Our neighbor Dan came over to say hi to the dogs and me while Caleb went to get a fourth key made – and still only mine works. We will be fixing that when we get back. Dan offered to drop us to the airport, even if we were leaving home at 4:15 am, to help us save on parking fees that start at $10/day. We laid down around midnight and I talked to Caleb’s different snores about how excited I was. He had made sure I had my camera, swim suit, and national park book before passing out.
Caleb woke me with, “We have to leave now!” I jumped out of bed and on the toilet while getting dressed. I grabbed my purse and sunglasses while he picked up the one bag we were bringing for a week of hiking and diving in Hawaii. He locked the door and then noticed Dan across the street, just calmly adjusting his vehicle for our presence. We felt rushed as he told us, “I was beginning to wonder…”
I wanted to ask why he didn’t knock, but I didn’t want to use the wrong tone either. Part of me had stayed up thinking about the shower and coffee I would have at 4:00 am, but here it was already 5:00 am and I hadn’t even said goodbye to the dogs. Surprisingly to us both, Dan got us to the airport in 15 minutes. Even more so was getting through security in under five, with an unexpected line at this hour.
We sat by Gate 13, reading, and thought about the coffee we could drink if either of us had bothered to get up. We didn’t, until they called early boarding for active duty. Here I come seat 7A. We got the three seats to ourselves, along with plenty of complimentary coffee, water, and one Mai Tai. I tried to sleep. Caleb said I accomplished that for 20 minutes. Otherwise I was admiring flying over a new ocean together or reading.
I was able to use the first class toilet once and luckily the back didn’t have a line – twice in 5.5 hours. I saw the mountain peak and grabbed my camera, then I saw the water through the clouds. Soon our plane was descending towards the beach. I wouldn’t say we got the ‘Hollywood airport’ at first because of all the dirt, but as soon as we landed I noticed the huts that make up the open air port. We stopped to remove our jackets and take a picture of a statue, but not before a dad put his daughter close enough to let her cry – touching the day lit bronze.
We found the right shuttle and the driver had us laughing for our two-minute ride. He delivers us to Thrifty where I had planned on picking up a Chevy Spark, but ended up leaving in a eep (no J) for its four-wheel drive capability. The agent tried to explain words and numbers and I just asked, “Where do I sign?” I’m grateful Caleb was there to make sure I don’t totally regret uttering that. We threw the bag in the back, but didn’t worry about the convertible top just yet.

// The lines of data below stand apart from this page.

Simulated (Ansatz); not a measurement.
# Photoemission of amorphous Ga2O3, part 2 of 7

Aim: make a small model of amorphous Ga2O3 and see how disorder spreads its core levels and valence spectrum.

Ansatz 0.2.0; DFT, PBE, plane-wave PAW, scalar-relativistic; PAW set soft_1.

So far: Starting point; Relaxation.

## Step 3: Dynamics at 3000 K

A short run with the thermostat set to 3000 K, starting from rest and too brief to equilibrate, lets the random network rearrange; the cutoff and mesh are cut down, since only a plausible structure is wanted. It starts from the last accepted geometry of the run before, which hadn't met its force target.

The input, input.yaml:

We had to visit a park, check-in to our hotel, wash our bodies, and find something to eat in two hours before checking in for our night dive. The park came as a surprise as I thought it was five minutes north. We stop at the visitor center and get directed to the fish pond to see turtles. I’d like to blame it on the lack of sleep or the sun, but I told the ranger it was tunnel vision that brought me within six feet of a sunbathing turtle.
There are two signs posted nearby and a line in the sand to keep people 20 feet away… oops. We walked further , touched the water, and looked at birds. We get a discount at Big Island Divers if we check in early and get there a minute before 1:00pm. The cashier has us try some flippers on and gladly agrees to rent me a mask like the one I own. We can now meet at the harbor at 2:45.
We check into the Holiday Inn and it’s open air like the airport – open patio to reception desk. I compliment the agent on her view and she checks our reward points. We got this room at half price. We’ll be on the second floor. We walk to Longboard Legends Pizza because it’s the second closest restaurant that we see next to McDonald’s that isn’t closed. We order the Thai pizza and a spicy sans-pepperoni one, ten inches each.
We walk back to the room to change and pull up to the Honokohau Harbor on time. Sitting there already is William from Montreal, a couple from San Francisco, and a girl who flew from Australia. Captain Justin gets the boat in the water while Dive master Jessi does the rest. They collect our shoes into a bin and welcome us aboard. Both are funny and willing to share their stories and the scientific stuff as we are eager to learn and see. The ride is short and the setup easy. Soon I am taking one stride forward – off the boat and into the water. Everything is amazing – my mask and wetsuit, the water temperature… and, holy crap, the visibility seems infinite. The beauty blows me away.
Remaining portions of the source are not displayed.